To start with, I am a technical translator (from English to French, though this is irrelevant here). I used to be an electronics engineer, but moved to the translation industry a couple of years ago. To make a short story, a client asked me to develop (for free, and for their internal resources) a macro that would clean French Word documents generated by different translation software. My strength here is not as much programming, but rather being able to understand the issues behind the French language and apply them in a code (though very awkwardly, I must say).
Now, what do I mean by "clean Word docs"?
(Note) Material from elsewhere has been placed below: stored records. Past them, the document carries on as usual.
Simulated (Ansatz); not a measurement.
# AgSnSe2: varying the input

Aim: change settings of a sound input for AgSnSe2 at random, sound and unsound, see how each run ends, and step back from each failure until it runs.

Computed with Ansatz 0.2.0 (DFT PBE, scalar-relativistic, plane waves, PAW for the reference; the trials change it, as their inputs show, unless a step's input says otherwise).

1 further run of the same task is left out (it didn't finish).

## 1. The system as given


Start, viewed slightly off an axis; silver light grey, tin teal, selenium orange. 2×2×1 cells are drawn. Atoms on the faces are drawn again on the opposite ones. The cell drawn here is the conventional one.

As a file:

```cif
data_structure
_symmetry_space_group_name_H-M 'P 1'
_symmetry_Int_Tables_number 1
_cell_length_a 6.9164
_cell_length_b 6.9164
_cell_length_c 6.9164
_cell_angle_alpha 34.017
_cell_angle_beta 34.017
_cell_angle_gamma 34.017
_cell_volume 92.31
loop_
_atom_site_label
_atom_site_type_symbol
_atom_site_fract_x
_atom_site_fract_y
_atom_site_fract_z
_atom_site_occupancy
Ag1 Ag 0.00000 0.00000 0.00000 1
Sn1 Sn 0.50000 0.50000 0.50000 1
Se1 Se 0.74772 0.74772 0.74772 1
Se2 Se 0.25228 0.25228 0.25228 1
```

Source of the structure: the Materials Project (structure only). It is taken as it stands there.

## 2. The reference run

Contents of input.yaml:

As you understand, every language has grammar rules. Some of them are simple. French is rather complex. We pinpointed about 40 rules that could be automated. Rules like deleting extra (unnecessary) spaces, applying punctuation rules (like using a hard space in front of a : symbol or between specific strings of characters), replacing English quotation marks (" ") by French quotation marks (« »), applying "French" as the language of the whole document (for the spellchecker), and so on. Basically, the whole idea is to accelerate the proofreading process and deliver a clean file. Yes, we do use powerful spellcheckers (more powerful than Word's), but their process is not fully automated, so using this macro does optimize the task. And, as you probably guessed it, one of the tasks is to clean those "tags" and highlight text in-between. Now, those "tags" are not tags as such (like html coding), but only markers input by the translator in some translation software that cannot handle highlighting features. Those markers are therefore processed through the macro to highlight text. That's it. I may come up with other features later on with those markers, but right now, that's the task I am working on.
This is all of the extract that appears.